I have a confession of sorts to make. It took me over 30 years to learn that there are only two problems that a firm can encounter in the pursuit of customers and revenue: figuring out how to seize the opportunity at hand, and how to stop a freefall. It is a game of Snakes and Ladders often played on a global scale, and sometimes lacking any enjoyment whatsoever.
Everything else – share capture, new product introductions, sales enablement, margin erosion, excessive churn, and hundreds of other descriptors – are variations on these two themes. Always. Without exception. The variations are important to be sure. Yet, the variations can make it difficult to clearly see the shortest pathway to opportunity or problem.
What is harrowing is that one or the other can be masked, disguised as something it’s not, and confusing management at the expense of precious time.
Is a technology leader that rapidly introduces new products or models on the growth path? If the aggregate revenue decline of existing products is greater than the upward slope of new ones, then it is in fact in freefall.

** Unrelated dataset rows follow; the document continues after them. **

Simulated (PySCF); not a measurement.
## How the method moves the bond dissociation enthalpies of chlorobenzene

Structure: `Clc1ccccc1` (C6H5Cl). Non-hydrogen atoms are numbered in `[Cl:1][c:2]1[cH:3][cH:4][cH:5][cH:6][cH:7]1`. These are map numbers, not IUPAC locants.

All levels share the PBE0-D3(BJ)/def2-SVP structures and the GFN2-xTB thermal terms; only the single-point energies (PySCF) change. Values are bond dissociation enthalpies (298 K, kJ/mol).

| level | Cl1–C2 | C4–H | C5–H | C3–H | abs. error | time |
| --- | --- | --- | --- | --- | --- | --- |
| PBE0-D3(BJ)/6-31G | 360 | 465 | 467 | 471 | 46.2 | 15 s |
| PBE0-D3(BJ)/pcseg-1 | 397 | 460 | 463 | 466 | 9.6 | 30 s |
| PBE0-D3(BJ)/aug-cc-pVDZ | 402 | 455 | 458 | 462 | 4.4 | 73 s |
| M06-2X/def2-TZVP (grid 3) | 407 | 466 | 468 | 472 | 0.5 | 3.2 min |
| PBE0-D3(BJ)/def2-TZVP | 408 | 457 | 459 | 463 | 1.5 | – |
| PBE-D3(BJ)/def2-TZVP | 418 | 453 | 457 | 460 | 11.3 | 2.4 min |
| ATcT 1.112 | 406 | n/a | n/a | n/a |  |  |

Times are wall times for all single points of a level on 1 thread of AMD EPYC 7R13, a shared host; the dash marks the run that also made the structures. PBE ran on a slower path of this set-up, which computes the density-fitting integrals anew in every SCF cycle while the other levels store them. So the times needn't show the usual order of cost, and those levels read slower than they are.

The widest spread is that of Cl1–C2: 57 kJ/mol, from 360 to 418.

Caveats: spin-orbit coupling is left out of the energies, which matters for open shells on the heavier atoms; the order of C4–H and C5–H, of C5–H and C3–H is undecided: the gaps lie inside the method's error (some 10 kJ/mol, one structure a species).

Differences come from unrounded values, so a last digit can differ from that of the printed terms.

Do declining revenues indicate a freefall, with no reserve parachute in sight? Tim Cook of Apple would tell you no.
False positives and false negatives are not the norm, but they are not as uncommon an occurrence as one might think.
When the CEO looks daily at the dashboard, increasingly similar to the complexity of a 747 cockpit, the most important question to answer is this: are we headed in the right direction? Speed matters, yes – but not nearly as much as the compass heading.